There are a lot of advocates for the strategy of making small changes one at a time. Practice one good habit regularly, and soon enough it will be a comfortable part of your life. A year's worth of such improvements can bring you to a very different place than where you started. All it takes is a willingness to try, persistence, and a little patience.

I think, though, that the strategy of making big changes has its place. I see it as being appropriate when big changes are urgently needed, and especially when big changes are inevitable.

Piggyback on inevitable change

Sometimes your life is simply going to change--you're going away to school, you're changing jobs, you're moving, you're getting married or divorced, your child is being born or going away to college. Times like these, many things about your life are going to change anyway--why not be strategic about it?

When you have to make a whole new schedule anyway, you have a natural opportunity to make big changes. Such a thing is always stressful, and the natural response to stress is to seek comfort and familiarity. Use that to your benefit.

Take a few minutes to think about the things that give you comfort and pleasure--and then think of which of those things are good for you. Make a list of comforts that are healthy and cheap--phone calls with old friends, long walks in the evening, visiting the library, reading the Sunday paper.

Then, when you make a new schedule to suit your new circumstances, go ahead and make an ideal schedule--include all the stuff you know you should do and leave out all the stuff that you know you shouldn't do--but be sure to include an abundance of things from your list of comforts.  (The birth of a new baby or starting a new job might seem to leave little or no time for simple comforts, but you can almost surely make time for some by leaving out the things you want to quit doing.)

Will it work? Maybe not. Maybe it won't work at all, and you'll have to go the slow route, taking small steps. But if you try the experiment when your schedule is all up in the air anyway, I think it's at least safe--you're not likely to end up further from where you want to be than you started. You're not even likely to lose any time that might have been spent adding one small habit--it's probably silly to try to make one more small change when you're already in the midst of major changes.

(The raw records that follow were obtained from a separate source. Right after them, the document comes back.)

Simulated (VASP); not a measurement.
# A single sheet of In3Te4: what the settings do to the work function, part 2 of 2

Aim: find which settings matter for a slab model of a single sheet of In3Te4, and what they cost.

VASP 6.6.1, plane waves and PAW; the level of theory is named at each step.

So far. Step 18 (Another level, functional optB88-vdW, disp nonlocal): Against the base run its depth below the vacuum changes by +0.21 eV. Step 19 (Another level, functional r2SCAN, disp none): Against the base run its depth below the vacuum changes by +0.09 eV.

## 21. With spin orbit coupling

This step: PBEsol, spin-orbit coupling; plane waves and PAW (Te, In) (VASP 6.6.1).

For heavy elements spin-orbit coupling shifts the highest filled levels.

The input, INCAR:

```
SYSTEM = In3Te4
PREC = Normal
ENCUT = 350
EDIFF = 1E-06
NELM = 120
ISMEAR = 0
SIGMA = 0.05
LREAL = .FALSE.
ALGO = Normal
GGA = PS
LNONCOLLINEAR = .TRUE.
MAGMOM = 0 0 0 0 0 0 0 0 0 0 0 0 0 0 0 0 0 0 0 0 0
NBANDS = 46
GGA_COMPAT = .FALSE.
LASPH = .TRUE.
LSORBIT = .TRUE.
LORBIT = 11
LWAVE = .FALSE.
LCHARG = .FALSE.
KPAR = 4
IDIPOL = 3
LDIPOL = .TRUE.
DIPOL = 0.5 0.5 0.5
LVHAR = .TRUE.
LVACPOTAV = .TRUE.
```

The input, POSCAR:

If you're not in the midst of major changes, it's more of an open question--because then you are losing time that might be spent making small changes. It could still work--people make big changes in their life all the time, even if many try and fail. If you want to make big changes, and if you've never tried--or haven't tried in a long time--it may be an experiment worth trying.

If not, small changes are another way to get where you're going. Not even a slow way, necessarily. Small changes can add up fast.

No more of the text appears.